And the finished film has loads of this kind of stuff. It’s a full-on 90 minutes of Mr J – overcoat, goatee, shades – and the head upside slapping of badly disposed gentlemen. With wah-wahing guitars aplenty. But that’s all John Singleton’s full-length film is. Anyone holding their breath waiting for it to add some substance to the superficial flash of the trailer is in serious danger of suffocation. The plot is the kind of clear-cut thing Kojak would have solved and left in a gift-wrapped bundle on his captain’s desk with 10 minutes of the episode still to run. Heavy on set-up and exposition, it buckles under the same weight that brought X-Men to its knees: the weight of franchise expectation.
Playing like the pilot for a TV series, the film Singleton, Jackson and co have actually made was clearly less important to all involved than getting everything set up for the sequels. You can almost hear that irritating studio exec muttering: “Hey, it doesn’t matter if characters and settings crop up for just a few seconds and then we never see them again. We’ll get back to them in Shaft 2...”
It’s an attitude that leads to some awe-inspiringly lazy film-making. The non-Shaft characters are so casually written that only seasoned scene-stealers like Blood Simple and The Usual Suspects’ veteran Dan Hedaya (as one of Shaft’s fellow cops) hold your attention for more than an eyeblink. Basically a post-American Psycho Bateman Lite, Christian Bale’s rich kid hardly seems a worthy adversary; the rock hard Shaft should steamroller him flat in seconds. And even the excellent Toni Collette is wasted, relegated to hanging around whimpering wanly in the background.

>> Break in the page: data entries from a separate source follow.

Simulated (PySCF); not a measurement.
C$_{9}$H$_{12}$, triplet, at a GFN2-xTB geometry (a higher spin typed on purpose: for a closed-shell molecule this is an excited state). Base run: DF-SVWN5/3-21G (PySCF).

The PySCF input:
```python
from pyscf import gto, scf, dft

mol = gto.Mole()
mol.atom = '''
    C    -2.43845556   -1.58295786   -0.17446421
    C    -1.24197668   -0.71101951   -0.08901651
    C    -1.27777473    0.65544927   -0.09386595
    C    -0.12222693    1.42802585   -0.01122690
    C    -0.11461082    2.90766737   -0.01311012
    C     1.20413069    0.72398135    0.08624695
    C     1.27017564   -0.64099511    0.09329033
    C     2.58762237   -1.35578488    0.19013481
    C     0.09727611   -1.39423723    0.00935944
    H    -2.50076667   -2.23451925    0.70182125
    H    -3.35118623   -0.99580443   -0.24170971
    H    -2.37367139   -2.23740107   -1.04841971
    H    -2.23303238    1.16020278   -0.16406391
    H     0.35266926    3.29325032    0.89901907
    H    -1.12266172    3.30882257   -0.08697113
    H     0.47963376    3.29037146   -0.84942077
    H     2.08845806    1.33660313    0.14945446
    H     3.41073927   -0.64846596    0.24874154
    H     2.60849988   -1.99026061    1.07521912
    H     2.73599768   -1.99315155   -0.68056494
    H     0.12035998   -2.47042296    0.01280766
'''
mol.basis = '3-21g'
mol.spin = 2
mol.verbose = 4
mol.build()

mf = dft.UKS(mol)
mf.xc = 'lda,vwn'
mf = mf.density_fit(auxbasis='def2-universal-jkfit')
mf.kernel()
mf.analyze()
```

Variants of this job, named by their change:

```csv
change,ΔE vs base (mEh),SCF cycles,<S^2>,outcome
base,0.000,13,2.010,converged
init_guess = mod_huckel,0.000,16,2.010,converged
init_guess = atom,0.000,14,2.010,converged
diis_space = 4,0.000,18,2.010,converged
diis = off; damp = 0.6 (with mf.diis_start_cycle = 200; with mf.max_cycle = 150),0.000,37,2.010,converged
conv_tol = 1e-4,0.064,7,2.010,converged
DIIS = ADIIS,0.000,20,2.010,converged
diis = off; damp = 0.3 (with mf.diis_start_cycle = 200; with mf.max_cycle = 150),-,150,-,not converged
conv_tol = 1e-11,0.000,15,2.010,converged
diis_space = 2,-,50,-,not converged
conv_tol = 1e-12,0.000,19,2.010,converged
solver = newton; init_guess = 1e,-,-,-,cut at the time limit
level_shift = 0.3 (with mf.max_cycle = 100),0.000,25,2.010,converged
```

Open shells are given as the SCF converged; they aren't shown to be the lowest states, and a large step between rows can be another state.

But – and it galls to admit it – the new Shaft is still difficult to dislike. It may have almost none of the requirements of a complete, well-balanced film, but it does have the coat, the shades, the wah-wah, and – most important of all – Samuel L. Flying solo above the movie title for virtually the first time, he fills in the gaps in script, plot and characterisation with the grandstanding charm that separates the movie stars from the boys. Throw in a blinding cameo from original Shaft star Richard Roundtree as Shaft’s Uncle J, an ageing private dick who’s a sex machine to all the chicks (it’s not a remake, it’s a sequel, see?), and you have just enough charisma glue to bind it all together. Just.